Trial list Number of players with a completion code How many players with a completion code are good enough to be included in the analysis The "defect": players with a completion code, but with unusuable data
clock_broad_shape 9 9 0
clock_specific_shape 9 7 2
counterClock_broad_shape 7 7 2
counterClock_specific_shape 4 4 0

Trial list	Number of players with a completion code	How many players with a completion code are good enough to be included in the analysis	The "defect": players with a completion code, but with unusuable data
clock_broad_shape	9	9	0
clock_specific_shape	9	7	2
counterClock_broad_shape	7	7	2
counterClock_specific_shape	4	4	0

In this case, a file named defect.csv should be created in this experiment plan's directory (/opt/tomcat/game-data/trial-lists/pilot04) with the following one line:

clock_specific_shape,2

The file can include lines for other trial lists of this experiment plan as well, but the defect values in them should be zeros, e.g.

clock_broad_shape,0

The defect file, of course, can be used to manage the player assignment based on other considerations too. For example, if you want 20 extra players (beyond what the standard balancing process would consider appropriate) to be assigned to trial_list_A, you can simply write

trial_list_A,20

Conversely, if you want trial_list_B to have 10 players fewer than the "balanced" numbers would justify (e.g. because you already have 10 records for an identical trial list accumulated a different experiment plan, and plan to add them to your analysis), you can use a negative defect value and write

trial_list_B,-10

Viewing the balancer's statistics

If you are working with the Rule Game server's data, you probably can obtain the numbers you want (how many players have been assigned to each trial list, how many of them have received completion code, etc) by looking at CSV files exported from the server and making appropriate calculations. However, you can also see these numbers by directly entering a SQL query, e.g.

use game;
	
select p.trialListId, count(*) from PlayerInfo p
where p.experimentPlan='pilot04' and
(p.completionCode  is not null or TIMESTAMPDIFF(minute, p.date, now())<60)
group by p.trialListId;
	
+-----------------------------+----------+
| trialListId                 | count(*) |
+-----------------------------+----------+
| clock_broad_shape           |        9 |
| clock_specific_shape        |        9 |
| counterClock_broad_shape    |        7 |
| counterClock_specific_shape |        4 |
+-----------------------------+----------+

The value reported for each trial list here is C+R, i.e. "completers" + "players in progress". You can vary the time cut-off value (60 min the sample query above) to see how R would change if you used a longer or shorter value.

Testing

The balancer unit of the game server re-reads the experiment's defect file (if it exists) every time a new player registers; any error messages go to the server log, /opt/tomcat/logs/catalina.out. If you want to see how the balancer would assign a new player, if one were to register right now, you can use the auxiliary script scripts/test-balancing.sh that comes with the application server code distribution. The script takes two arguments:

the width of the window (in hours) within which a new player is considered to be "in progress"; use 1 to emulate the balancer inside the server.
the name of the experiment plan

For example:

~vmenkov/w2020/game/scripts/test-balancing.sh 1 default
Looking back at hrs=1.0
Plan=default
Dec 14, 2020 8:09:25 PM edu.wisc.game.util.Logging info
INFO: EM created, flushMode=AUTO
Read 2 entries from the defect file
C+R-D for (trial_1)=-1
C+R-D for (trial_3)=1
If a player were to register now, it would be assigned to trialList=trial_1

Appendix: statistics

To get a better idea on how players behave, we carried out some measurements on players that had registered in all pilot* experiment plans, as of 2020-12-13.

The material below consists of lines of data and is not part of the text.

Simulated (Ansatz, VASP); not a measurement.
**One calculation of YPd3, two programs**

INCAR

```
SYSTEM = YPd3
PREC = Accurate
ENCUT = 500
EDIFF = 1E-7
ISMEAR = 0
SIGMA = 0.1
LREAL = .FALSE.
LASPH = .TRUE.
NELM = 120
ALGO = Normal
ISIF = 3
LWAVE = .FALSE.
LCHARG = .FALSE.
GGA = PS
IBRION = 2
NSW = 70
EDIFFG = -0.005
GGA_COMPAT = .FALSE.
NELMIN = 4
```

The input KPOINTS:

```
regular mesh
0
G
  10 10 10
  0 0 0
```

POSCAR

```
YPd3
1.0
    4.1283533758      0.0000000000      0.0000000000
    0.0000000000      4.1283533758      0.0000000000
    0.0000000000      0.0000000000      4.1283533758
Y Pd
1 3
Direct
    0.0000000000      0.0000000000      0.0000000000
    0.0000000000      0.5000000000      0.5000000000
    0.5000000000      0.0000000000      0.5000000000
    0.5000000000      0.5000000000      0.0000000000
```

The numbers below were obtained using SQL scripts sql/timing.sql and sql/episode-length.sql.

(A) How much time it took for "completers" to get from registration to the end of their last episode? The 77 players are divided into groups based on the time rounded up to multiples of 10 min:

+---------+------------------+
| minutes | Completers count |
+---------+------------------+
|      10 |                1 |
|      20 |               23 |
|      30 |               37 |
|      40 |                7 |
|      50 |                7 |
|      60 |                1 |
|      70 |                1 |
+---------+------------------+

We see that 76 "completers" out of 77 achieved completion within 60 min since registration.

(B) How soon after registration did "quitters" end working?

+---------+-----------------+
| minutes | Quitters  count |
+---------+-----------------+
|      10 |              12 |
|      20 |               7 |
|      30 |               1 |
|      40 |               2 |
|      50 |               1 |
|      60 |               1 |
|      80 |               2 |
+---------+-----------------+

Out of 26 people, 24 ended their participation within 60 min since registration.

(C) How closely are a player's episodes spaced? For each episode played by the players in these experiment plans, we measured either:

The time from registration to the end of the first episode;
The time from the end of the previous episode to the end of this episode.

Therefore, the time measured represents the time taken by playing an episode, plus the length of any break the player may have taken between the end of the episdoe and the beginning of this one.

Rounded up to whole minutes, the times are distributed as follows:

+---------+----------------+
| minutes | Episodes count |
+---------+----------------+
|       1 |            989 |
|       2 |            571 |
|       3 |            139 |
|       4 |             41 |
|       5 |             23 |
|       6 |             16 |
|       7 |              4 |
|       8 |              2 |
|       9 |              1 |
|      10 |              1 |
|      11 |              2 |
|      12 |              3 |
|      13 |              1 |
|      14 |              1 |
|      16 |              1 |
|      19 |              1 |
|      21 |              1 |
|      24 |              1 |
|      32 |              1 |
|      33 |              1 |
|      47 |              1 |
|      51 |              1 |
+---------+----------------+

While there are some people who may have taken close to an hour to complete an episode, 99% of all episodes took less than 10 minutes. This indicates that one can discriminate "quitters" vs. "players in progress" somewhat more precisely by looking at the time since last activity vs. time since registration.